Northern Star Raises FY26 Cost Guidance Amid Production Setbacks
Northern Star Resources has revised its FY26 all-in sustaining cost guidance upward following a downgrade in production forecasts and rising royalties, signaling tighter margins ahead.
- FY26 AISC guidance increased to A$2,600-2,800/oz from A$2,300-2,700/oz
- Production guidance lowered to 1,600-1,700koz from 1,700-1,850koz
- Higher royalties driven by elevated gold prices add approximately A$40/oz
- Sustaining capital expenditure guidance remains steady at ~A$750 million
- December quarterly results due 22 January will provide further clarity
Northern Star Revises Cost and Production Outlook
Northern Star Resources Ltd (ASX, NST) has updated its FY26 all-in sustaining cost (AISC) guidance, reflecting operational challenges and cost pressures that have emerged since its initial forecast. The company now expects AISC to range between A$2,600 and A$2,800 per ounce, up from the previous guidance of A$2,300 to A$2,700 per ounce.

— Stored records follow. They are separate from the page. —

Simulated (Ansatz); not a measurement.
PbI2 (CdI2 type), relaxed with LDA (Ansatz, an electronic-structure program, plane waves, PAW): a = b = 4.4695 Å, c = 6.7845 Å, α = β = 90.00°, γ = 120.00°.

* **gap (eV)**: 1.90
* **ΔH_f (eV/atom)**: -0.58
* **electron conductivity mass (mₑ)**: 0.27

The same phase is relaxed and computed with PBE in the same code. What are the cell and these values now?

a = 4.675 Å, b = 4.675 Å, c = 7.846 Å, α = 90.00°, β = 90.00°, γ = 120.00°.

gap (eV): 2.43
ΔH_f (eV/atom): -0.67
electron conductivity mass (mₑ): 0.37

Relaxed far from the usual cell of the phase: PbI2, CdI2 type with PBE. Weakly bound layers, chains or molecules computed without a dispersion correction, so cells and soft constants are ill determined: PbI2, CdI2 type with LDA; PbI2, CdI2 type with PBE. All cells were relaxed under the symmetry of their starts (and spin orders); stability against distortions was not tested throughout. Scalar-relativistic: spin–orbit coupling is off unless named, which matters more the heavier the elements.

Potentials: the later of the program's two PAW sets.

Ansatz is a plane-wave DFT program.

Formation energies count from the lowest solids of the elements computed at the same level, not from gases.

This upward revision follows a downward adjustment in the group’s production guidance, which was lowered to 1,600-1,700 thousand ounces from an earlier estimate of 1,700-1,850 thousand ounces. The reduction in gold sales across Northern Star’s three production centres during the December quarter has been the primary driver behind this change.
Impact of Elevated Gold Prices and Royalties
In addition to lower production volumes, Northern Star cited higher royalties as a significant factor pushing costs higher. Elevated gold prices have increased royalty expenses by approximately A$40 per ounce compared to initial forecasts. Despite these cost pressures, the company has maintained its sustaining capital expenditure guidance at around A$750 million, which translates to roughly A$450 per ounce, slightly above the previous A$420 per ounce estimate.
The company’s Managing Director and CEO, Stuart Tonkin, authorised the release of this update ahead of the December quarterly results scheduled for 22 January 2026. These upcoming results will provide investors with more detailed insights into the operational performance and cost dynamics that have influenced the revised guidance.
Looking Ahead
While the revised guidance signals tighter margins for Northern Star in FY26, the company’s ability to manage sustaining capital and navigate royalty costs will be critical. Market watchers will be keen to see how the December quarter results align with these updated forecasts and what strategies Northern Star might deploy to mitigate cost pressures moving forward.
Bottom Line?
Northern Star’s cost pressures underscore the challenges of sustaining profitability amid fluctuating production and rising royalties.
Questions in the middle?
- How will December quarter results influence Northern Star’s full-year profitability?
- What strategies will Northern Star implement to manage higher royalties and cost per ounce?
- Could further production setbacks lead to additional revisions in FY26 guidance?